I need to consume a rather large amounts of data from a daily CSV file. The CSV contains around 120K records. This is slowing to a crawl when using hibernate. Basically, it seems hibernate is doing a SELECT before every single INSERT (or UPDATE) when using saveOrUpdate(); for every instance being persisted with saveOrUpdate(), a SELECT is issued before the actual INSERT or a UPDATE. I can understand why it's doing this, but its terribly inefficient for doing bulk processing, and I'm looking for alternatives
I'm confident that the performance issue lies with the way I'm using hibernate for this, since I got another version working with native SQL (that parses the CSV in the excat same manner) and its literally running circles around this new version)
So, to the actual question, does a hibernate alternative to mysqls "INSERT ... ON DUPLICATE" syntax exist?
Or, if i choose to do native SQL for this, can I do native SQL within a hibernate transaction? Meaning, will it support commit/rollbacks?
There are many possible bottlenecks in to bulk operations. The best approach depends heavily on what your data looks like. Have a look at the Hibernate Manual section on batch processing.
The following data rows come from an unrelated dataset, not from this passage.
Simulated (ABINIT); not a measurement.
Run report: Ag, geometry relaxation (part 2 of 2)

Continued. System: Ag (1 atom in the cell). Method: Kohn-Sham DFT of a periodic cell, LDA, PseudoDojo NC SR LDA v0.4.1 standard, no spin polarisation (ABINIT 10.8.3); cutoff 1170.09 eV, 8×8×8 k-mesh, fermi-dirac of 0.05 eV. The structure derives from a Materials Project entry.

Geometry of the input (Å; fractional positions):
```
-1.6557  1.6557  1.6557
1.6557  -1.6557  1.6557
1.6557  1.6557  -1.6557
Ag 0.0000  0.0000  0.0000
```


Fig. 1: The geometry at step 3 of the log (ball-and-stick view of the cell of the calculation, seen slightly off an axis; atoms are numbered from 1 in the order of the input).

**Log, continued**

At a minimum, make sure you are using the following pattern (copied from the manual):
Session session = sessionFactory.openSession();
Transaction tx = session.beginTransaction();
for ( int i=0; i<100000; i++ ) {
Customer customer = new Customer(.....);
session.save(customer);
if ( i % 20 == 0 ) { //20, same as the JDBC batch size
//flush a batch of inserts and release memory:
session.flush();
session.clear();
}
}
tx.commit();
session.close();
If you are mapping a flat file to a very complex object graph you may have to get more creative, but the basic principal is that you have to find a balance between pushing good sized chunks of data to the database with each flush/commit and avoiding exploding the size of the session level cache.
Lastly, if you don't need Hibernate to handle any collections or cascading for your data to be correctly inserted, consider using a StatelessSession.
From Hibernate Batch Processing
For update i used the following :
Session session = sessionFactory.openSession();
Transaction tx = session.beginTransaction();
ScrollableResults employeeCursor = session.createQuery("FROM EMPLOYEE")
.scroll();
int count = 0;
while ( employeeCursor.next() ) {
Employee employee = (Employee) employeeCursor.get(0);
employee.updateEmployee();
seession.update(employee);
if ( ++count % 50 == 0 ) {
session.flush();
session.clear();
}
}
tx.commit();
session.close();
But for insert i would go for jcwayne answer
According to an answer to a similar question, it can be done by configuring Hibernate to insert objects using a custom stored procedure which uses your database's upsert functionality. It's not pretty, though.
High-throughput data export
If you only want to import data without doing any processing or transformation, then a tool like PostgreSQL COPY is the fastest way o import data.
Batch processing
However, if you need to do the transformation, data aggregation, correlation/merging between existing data and the incoming one, then you need application-level batch processing.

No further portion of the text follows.